Tuesday, December 30, 2014

Book Review: The Chocolate Tasting Kit by Eagranie Yuh

Eagranie Yuh's new chocolate book and kit, The Chocolate Tasting Kit, shows us that the world of chocolate is just as complex and fascinating as the worlds of wine, coffee, and tea. Ever wanted to know the difference between white and dark chocolates? Hungry to identify the top chocolate producers and regions worldwide? Yuh's 48-page book, just one of multiple components in The Chocolate Tasting Kit, offers all of the gooey details succinctly, and it's fun to read.

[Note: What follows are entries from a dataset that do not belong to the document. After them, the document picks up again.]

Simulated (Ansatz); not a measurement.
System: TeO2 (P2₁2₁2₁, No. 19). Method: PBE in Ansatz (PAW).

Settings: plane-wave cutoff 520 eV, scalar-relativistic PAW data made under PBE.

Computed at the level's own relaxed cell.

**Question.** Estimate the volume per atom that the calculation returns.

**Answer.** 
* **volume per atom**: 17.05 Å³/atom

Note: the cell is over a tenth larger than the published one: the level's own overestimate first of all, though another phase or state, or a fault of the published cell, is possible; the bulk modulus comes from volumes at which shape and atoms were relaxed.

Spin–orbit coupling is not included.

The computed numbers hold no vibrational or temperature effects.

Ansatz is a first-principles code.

Is The Chocolate Tasting Kit just for chocolate geeks? Well, it does include around 100 "tasting notes," little cards for filling out price, chocolate origin, flavor notes, and more that only the most chocolate-obsessed might eventually use up. It also comes with a pouch for storing labels from your favorite chocolates as well as 12 tasting flashcards; for example, the "fruity" flashcard reads: Fruity is one of the biggest flavor families in chocolate—which makes sense, since chocolate comes from a  fruit. The most common flavors are red fruits, berries, and citrus. When it comes to citrus, see if you can distinguish between the fruit, which is more sour, and the zest, which is brighter.
Tasting Notes
But no. The Chocolate Tasting Kit is a practical resource for anyone who wants to learn about chocolate, and it opens up the world of chocolate in ways that few other resources have.

To get the most out of this kit, begin by reading the book. I learned so many fascinating facts, such as the difference between mass-market and fine chocolates and how chocolate makers coax the inherent flavors from cacao beans through the conching process. 

In style, Yuh's writing is witty but doesn't include the tacky chocolate puns usually found in writing on chocolate. Amazingly, the book keeps things light while informing us of such things as the complex five-step process of turning cacao beans into chocolate. Like producing wine, fine chocolate production requires masterful technique and an appreciation for the natural flavors found in fruit.

After reading the book, it becomes clear how to use the rest of the tasting kit. The flavors and descriptions of single-origin chocolates had me salivating and anxious to sample a few top chocolates. Importantly, The Chocolate Tasting Kit DOES NOT include chocolate. I imagine that this would be too difficult to monitor, as the freshness of good chocolate is far shorter than the freshness of a good book. In other words, it just wouldn't be practical to include chocolate in a kit that will likely stay on book shelves for years to come.


Accordingly, I went out and purchased some of Portland, Oregon's best chocolates—Woodblock Chocolate, Alma, and Moonstruck. Next, I peeled off a few tasting notecards and began filling out the information. Between this and the tasting-note flashcards, I quickly found flavors and aromas in the chocolates that I had never identified before. And I call that a success.

Chocolate is something everyone has access to and that most people love. Eagranie Yuh's The Chocolate Tasting Kit is a one-of-a-kind resource for expanding your world of chocolate.

Price: $24.95
Publisher: Chronicle Books
Where to Buy: www.chroniclebooks.com

3 comments:

Marilyn said...

This is a great review. It's entertaining and fun, I learned a lot about what the book has to offer, and it made me want to read the book. Exactly what I want from a review. Thanks!

Mattie Bamman said...

Glad you liked the review! Thank you for the kind words Marilyn. Let me know if you find a great chocolate or two...

Leeann Froese said...

We have one of these kits and were lucky enough to have a tasting done for our team at Town Hall by the talented and lovely Eagranie Yuh. This kit offers a great opportunity for a party.